DeSpirito: Pretty similar, it really is a global business and what we've seen is that we think about it in terms of the productivity of the R&D, and there indeed was a dip in the productivity of R&D, but all the companies pared back, got a little better at R&D and so we're starting to see the fruits of those efforts now.

Wall: What's the second sector that you like?

DeSpirito: Financials.

Wall: That's a quite controversial one.

DeSpirito: Sure.

Wall: I think even people would be with the shortest memories will remember everything that's happened, sort of, five or six years ago, but you are now feeling positive on them?
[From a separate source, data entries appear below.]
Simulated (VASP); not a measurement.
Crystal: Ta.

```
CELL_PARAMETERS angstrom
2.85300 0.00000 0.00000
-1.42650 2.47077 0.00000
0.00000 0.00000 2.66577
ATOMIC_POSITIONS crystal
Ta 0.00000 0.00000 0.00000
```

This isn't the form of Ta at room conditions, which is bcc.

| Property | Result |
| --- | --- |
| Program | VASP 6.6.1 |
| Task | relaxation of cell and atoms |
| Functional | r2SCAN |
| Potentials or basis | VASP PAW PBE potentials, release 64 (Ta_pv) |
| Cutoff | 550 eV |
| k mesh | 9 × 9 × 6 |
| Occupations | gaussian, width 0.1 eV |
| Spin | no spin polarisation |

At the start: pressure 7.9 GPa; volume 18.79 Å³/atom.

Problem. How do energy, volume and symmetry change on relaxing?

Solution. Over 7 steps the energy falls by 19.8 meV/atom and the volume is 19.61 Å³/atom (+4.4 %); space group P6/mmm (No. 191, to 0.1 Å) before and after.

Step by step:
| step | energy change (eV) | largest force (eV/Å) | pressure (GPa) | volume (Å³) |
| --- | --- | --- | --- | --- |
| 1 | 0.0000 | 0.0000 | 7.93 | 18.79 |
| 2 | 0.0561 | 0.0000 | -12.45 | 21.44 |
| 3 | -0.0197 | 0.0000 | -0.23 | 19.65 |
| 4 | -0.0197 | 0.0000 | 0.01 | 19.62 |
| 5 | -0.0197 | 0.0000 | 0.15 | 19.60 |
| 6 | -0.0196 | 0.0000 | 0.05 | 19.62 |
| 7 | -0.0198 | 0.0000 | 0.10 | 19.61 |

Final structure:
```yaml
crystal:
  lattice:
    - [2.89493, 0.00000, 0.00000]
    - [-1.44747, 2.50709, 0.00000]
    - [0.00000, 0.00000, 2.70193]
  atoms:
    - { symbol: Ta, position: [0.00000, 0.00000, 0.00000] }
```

DeSpirito: We are and I think that's part of the painful memory of what happened in '08 is definitely what part makes these sectors attractive. What we see there is a sector that's really transformed itself. It's made a real significant change which is a change in the balance sheets.

The balance sheets they are required to have a lot more capital, they also – the assets that they are putting on their books are lot less risky and the liabilities are more liquid. Now most investors have looked then said, oh, well they will never be as profitable as they once were and so they are getting very low valuations.

In fact, the most discounted of any sector. We look at it, and say this is great because they are most stable now. They are going to be more utility-like going forward and the capital they hold today is sufficient, and even if we experience another violent global financial crisis like we did in '08, they should still have enough capital to survive and live another day.

Wall: So, is it back to sort of old school banking? You only lend out the money that you take in or is it are you seeing compelling reasons to invest in, sort of, investment banks as well?

DeSpirito: Yeah. We're finding the best opportunities in the universal banks. So it's a combination of lending out your balance sheet which is traditional banking, but there is also a lot of fee income either through trading revenues, brokerage asset management, et cetera. So, it's really a combination.

Wall: What's the third sector today?

DeSpirito: Technology.

Wall: I can see you're wearing technology there. Is that backing out the conviction that you have in this sector.

DeSpirito: Well, we are convicted in sector. We do not own this particular stock, but what we see is a number of very large global franchise in the U.S. They are growing a little more slowly than they had historically, but they are still growing. It's also the sector that we see the best balance sheets and that's leading – the balance sheets combined with the underlying fundamentals are leading to very strong dividend growth.

Wall: It's quite interesting, isn't it, because 12 years ago, if you'd have said that a tech company would be in an income trust, no one would have ever believed you, there are much more about growth, but now they are global players, they are mega caps and they can compete with the other sectors we've been talking about.

DeSpirito: Yeah, and they have become franchises and that's what's really important to us because franchises imply durability of that income stream.

Wall: Tony, thank you very much.

DeSpirito: Thank you, my pleasure.

Wall: This is Emma Wall for Morningstar. Thank you for watching.

The information contained within is for educational and informational purposes ONLY. It is not intended nor should it be considered an invitation or inducement to buy or sell a security or securities noted within nor should it be viewed as a communication intended to persuade or incite you to buy or sell security or securities noted within. Any commentary provided is the opinion of the author and should not be considered a personalised recommendation. The information contained within should not be a person's sole basis for making an investment decision. Please contact your financial professional before making an investment decision.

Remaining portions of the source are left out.